Another thing is that the endpoint is running and charging me while this happens, so thinking in download the result to S3 and getting it from there...but want to solve the monitor issue so I can understand how to improve this.

Thanks!

AmanSehgal · ‎08-31-2022

Could you please add the link from where you got the code? I think you forgot to add it.

Also could you please add some screenshots of what you can see and what you're trying to achieve?

alejandrofm · ‎09-01-2022

Sure! I'm using this example:

https://docs.databricks.com/dev-tools/python-sql-connector.html#language-SQL%C2%A0warehouse

Attached is the image of what I'm looking at. It was canceled by timeout, but can't find a way to know if my local connection is slow, databricks is slow, or the node is slow. Need to have a little more information to improve these queries.

thanks!!!

AmanSehgal · ‎09-01-2022

Icons in query history explained:

Blue dotted circle means query is running
Hourglass icon means the query is queued
Red square means the query faile
Green tick means the query execution was successful

When a query execution finishes, it'll either have a red square or a green tick. Click on your query to see the metrics that opens up on right side of your screen. In the IO section you'll see:

Rows returned
Rows read
Bytes read
Bytes read from cache
Bytes written

In your python code, when you call `cursor.fetchall()`, then you can check how many rows did you receive and map that to query history output.

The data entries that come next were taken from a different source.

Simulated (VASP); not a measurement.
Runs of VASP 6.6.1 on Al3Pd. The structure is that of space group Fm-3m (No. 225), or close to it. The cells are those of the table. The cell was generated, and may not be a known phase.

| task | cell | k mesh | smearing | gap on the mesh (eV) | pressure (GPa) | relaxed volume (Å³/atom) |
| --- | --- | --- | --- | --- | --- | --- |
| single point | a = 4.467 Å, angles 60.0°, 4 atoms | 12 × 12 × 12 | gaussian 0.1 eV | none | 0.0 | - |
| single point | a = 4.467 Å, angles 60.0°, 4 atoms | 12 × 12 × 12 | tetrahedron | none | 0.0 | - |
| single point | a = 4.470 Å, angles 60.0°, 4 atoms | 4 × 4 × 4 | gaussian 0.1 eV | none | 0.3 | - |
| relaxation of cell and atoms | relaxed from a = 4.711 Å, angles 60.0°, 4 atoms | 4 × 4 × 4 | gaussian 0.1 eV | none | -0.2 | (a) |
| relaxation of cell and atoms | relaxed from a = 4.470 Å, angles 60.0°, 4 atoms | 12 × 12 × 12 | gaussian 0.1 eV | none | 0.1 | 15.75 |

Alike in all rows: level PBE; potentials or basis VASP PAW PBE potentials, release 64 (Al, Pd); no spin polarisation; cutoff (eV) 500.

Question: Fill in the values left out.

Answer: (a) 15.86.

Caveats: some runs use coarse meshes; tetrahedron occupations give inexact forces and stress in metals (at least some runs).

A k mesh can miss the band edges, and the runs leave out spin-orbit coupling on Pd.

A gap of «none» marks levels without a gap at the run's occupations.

result = cursor.fetchall()
print(len(result))

Also, once your query execution finishes, the warehouse will shut down after defined minutes of inactivity or you can shut it down manually.

alejandrofm · ‎09-01-2022

Yes, the query was successful, but I still don't have the data available (maybe is downloading), I need to know the size of the data being downloaded or the progress of that download.

Just tried increasing the capacity of the cluster x2 and x4, the speed of the "download" decreases, but I don't understand why. It makes no sense that with my home connection the size of the cluster affect the download speed (once the results are available).

Thanks!

AmanSehgal · ‎09-01-2022

Did you check the metrics on DB SQL as advised ? how much data or how many rows are you expecting?

alejandrofm · ‎09-01-2022

Sorry, didn't see the "expand" button. In that list of fields, should I look for "bytes written"?

And with print(len(result)) I'll know the size but once downloaded, I need to know how it goes, how many bytes I downloaded, and how many remaining...something like that so the user can know if need to cancel because it's trying to download 3Tb or it's downloading 200MB and is just a slow connection.

Thanks!

Vidula · ‎09-17-2022

Hi @Alejandro Martinez

Hope all is well! Just wanted to check in if you were able to resolve your issue and would you be happy to share the solution or mark an answer as best? Else please let us know if you need more help.

We'd love to hear from you.

Thanks!